Thursday 3 May 2012

Obscurity Files - Doctor Detroit

You know Dan Aykroyd, right? Lovely, wholesome Dan Aykroyd? Can you imagine him playing a pimp with a metal hand and a name that makes about as much sense as his decision to make Blues Brothers 2000? Well, Aykroyd doesn't care what you think. He went and did it any way.

Don't be fooled by that funny, clever and rather brilliantly stupid trailer. Doctor Detroit is a baaaaaad movie. This was back in 1983, shortly after Aykroyd had left Saturday Night Live and was trying on new comedy characters for size. Here he plays the mild mannered Clifford Skridlow, forced to take on a secret identity to protect a group of kindly hookers from the criminal genius known as Mom.
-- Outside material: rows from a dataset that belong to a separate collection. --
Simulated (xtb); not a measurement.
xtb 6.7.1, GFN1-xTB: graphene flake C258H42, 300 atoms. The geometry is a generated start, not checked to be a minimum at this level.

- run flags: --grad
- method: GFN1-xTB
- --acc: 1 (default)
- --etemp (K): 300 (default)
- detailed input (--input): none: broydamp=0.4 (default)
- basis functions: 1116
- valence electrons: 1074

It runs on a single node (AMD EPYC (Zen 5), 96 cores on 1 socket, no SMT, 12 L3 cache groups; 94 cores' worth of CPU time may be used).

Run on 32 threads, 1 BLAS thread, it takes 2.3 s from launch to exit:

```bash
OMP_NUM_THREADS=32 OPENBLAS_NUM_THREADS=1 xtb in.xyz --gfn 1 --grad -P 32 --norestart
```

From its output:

There's a scene at the start of the movie where bad guy Smooth, facing an interrogation from bad guy Mom, invents a false crime overlord using information gleamed off the walls and nearby objects, in the fashion of The Usual Suspects but ten years before Kevin Spacey did it. However, instead of coming up with one of cinemas greatest bad guys like Keyser Soze, he instead creates the nonsensical sounding Doctor Detroit. Spotting Aykroyd's hapless loser in an Indian restaurant, he makes his gaggle of prostitutes take him on a night on the town, eventually persuading him to become Doctor Detroit in exchange for all the parties and guilty sex he can manage.

It's basically the Nutty Professor with 'Doctor Detroit' being Dan Aykroyd's own version of the nihilistic Buddy Love. As comedy creations go, this actually manages to be worse than Aykroyd's crusty old judge Alvin Valkenheiser in his car crash directorial debut Nothing But Trouble. Juggling his new life as a pimp with his old life as a professor of chivalry (what?), he decides a disguise is in order to protect his identity.

Donning a bad wig, a peculiar snarl and (quite bizarrely and unexplainably) a metal gauntlet that he wears over his right hand, Clifford Skridlow's alter ego soon becomes a formidable presence in the underworld, without actually doing anything to warrant it. But then, given that the Doctor's main rival is a dowdy 60 year old woman called Mom, it wouldn't take much for Skridlow to rule those streets.



It might seem odd to over-analyse such a ridiculous comedy concept, but it makes no sense as to why Skridlow would want to take on this persona. Yes, his harum of 80's beauties may include future The Nanny star Fran Drescher and future wife of Dan Aykroyd and dream woman of Garth Algar, Donna Dixon, but why would he want to get involved with them? As life destroying alter ego's go, Doctor Detroit gives Tyler Durden a run for his money. This film may also have the most pointless tag line of the 1980's. "He's making the world safe for insanity". What does that even mean? If the film has one redeeming feature, it's the gloriously 80's Devo theme song that doesn't deserve to be attached to such a crapfest as Doctor Detroit.


In the grand tradition of cheesy American sitcoms and Mrs Doubtfire, the finale involves Aykroyd attending two parties in the same building at the same time, switching outfits as he runs through the kitchens. Why do kitchen staff ever say anything when people invade their work environment like that? Throw in an impromptu dance routine and an appearance by James Brown, and you've got yourself the strangest scene a film about prostitution has ever had.


Don't get me wrong, I love me a bit of Dan Aykroyd, but he's at his best when he's a supporting player. It's clear that he wanted to succeed so badly as a comic leading man, but with vehicles like this, no wonder that never really happened. Thank god they never produced the sequel that was threatened in the closing credits. Sorry Dan, not this time.



Save from obscurity? NO.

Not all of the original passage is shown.